Monday, January 08, 2007

I don’t usually compliment myself…


Someone call 911 because it just might happen.

I’m not good with money…never have been.
Never been good at telling someone to go fuck themselves even though I should have.
I don’t hate…but I do hate the things that people do sometimes, myself included.
I try very hard not to judge…but when I do…I have to consider what I would do in the same situation.

I realized today that I have one quality that few people have

I’m a good person

I always thought that people that had to explain why they were a good person was weird. To me it meant they weren’t. I never realized the justification that people had to prove.

I will give any person a bazillion chances
I will be nice to you tomorrow, today and in the next century.
I will lie, cheat and steal for someone I care about
I will look at them with wide eyes and an open heart.
I will do anything for anyone…even if they don’t deserve it...even if I don’t know them.

I keep getting run over by freight trains…this is my decision but it’s only because I get too connected to people too quickly. It’s in me and I can’t change it, nor do I want to.

I’d rather live life and be hurt than live life and be a vegetable.

I’ve hung on to things for to long and I know I have to hang some shit up and let goodwill take it away. It’s hard….and of course it’s life.

Man, things walk into someone’s life and then walk back out.

The hardest thing that I’ve encountered in my life is people that aren’t like me.

People that see life as a long, cold place…or everyday is the same.
Digging out of a hole that they…maybe…can’t quite reach the edge
Giving up…letting things engulf them
I’ve been there…and all of the above still apply

I guess it’s just how you pull yourself out of the quicksand. I do it really poorly…but some people get down right nasty about it.

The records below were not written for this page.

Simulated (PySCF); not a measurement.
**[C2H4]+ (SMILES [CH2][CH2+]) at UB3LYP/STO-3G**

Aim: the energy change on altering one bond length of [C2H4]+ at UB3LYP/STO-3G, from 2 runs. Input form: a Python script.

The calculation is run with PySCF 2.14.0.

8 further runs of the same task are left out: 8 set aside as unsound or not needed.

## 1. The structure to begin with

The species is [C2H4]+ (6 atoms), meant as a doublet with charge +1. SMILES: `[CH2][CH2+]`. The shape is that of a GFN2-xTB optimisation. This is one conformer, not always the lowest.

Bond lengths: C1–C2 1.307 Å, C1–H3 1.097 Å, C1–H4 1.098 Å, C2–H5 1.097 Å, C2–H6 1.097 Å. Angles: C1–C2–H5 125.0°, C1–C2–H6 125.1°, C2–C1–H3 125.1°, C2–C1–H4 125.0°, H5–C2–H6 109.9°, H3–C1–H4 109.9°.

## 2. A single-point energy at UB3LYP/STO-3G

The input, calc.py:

Life isn’t easy and no one said it would be…but people are really shitty sometimes and it actually makes me a little sad.

“Some people don’t have the chance to get old.”

I read that quote when I was at a docs office one day and it spoke volumes.

I just think if you open your eyes everyday…walking out to your car…just going to work …seeing the sun or the rain…everything is what you make it I guess. It’s just to fucking precious to pass by…

But people do….their choice.

My choice...don't pass up a great pair of shoes...heh

5 Comments:

Blogger mindy said...

i'm a taurus, so i'll give you chance after chance and then.. i'll have had enough and never speak to that person again. ever.
love the shoes!

6:20 AM  
Blogger Walter said...

those shoes look wicked. :)

7:07 AM  
Blogger Walter said...

Um, if Mindy can be a Taurus, can i be a Lexus, or BMW? I'm originally a 70's Ford Pinto, and when someone taps my backside I tend to explode. :(

1:52 PM  
Blogger mindy said...

i used to be an accord.
:)

3:59 PM  
Blogger iamfallingfromgrace said...

i wanna be a car!!! i wanna be a car!!!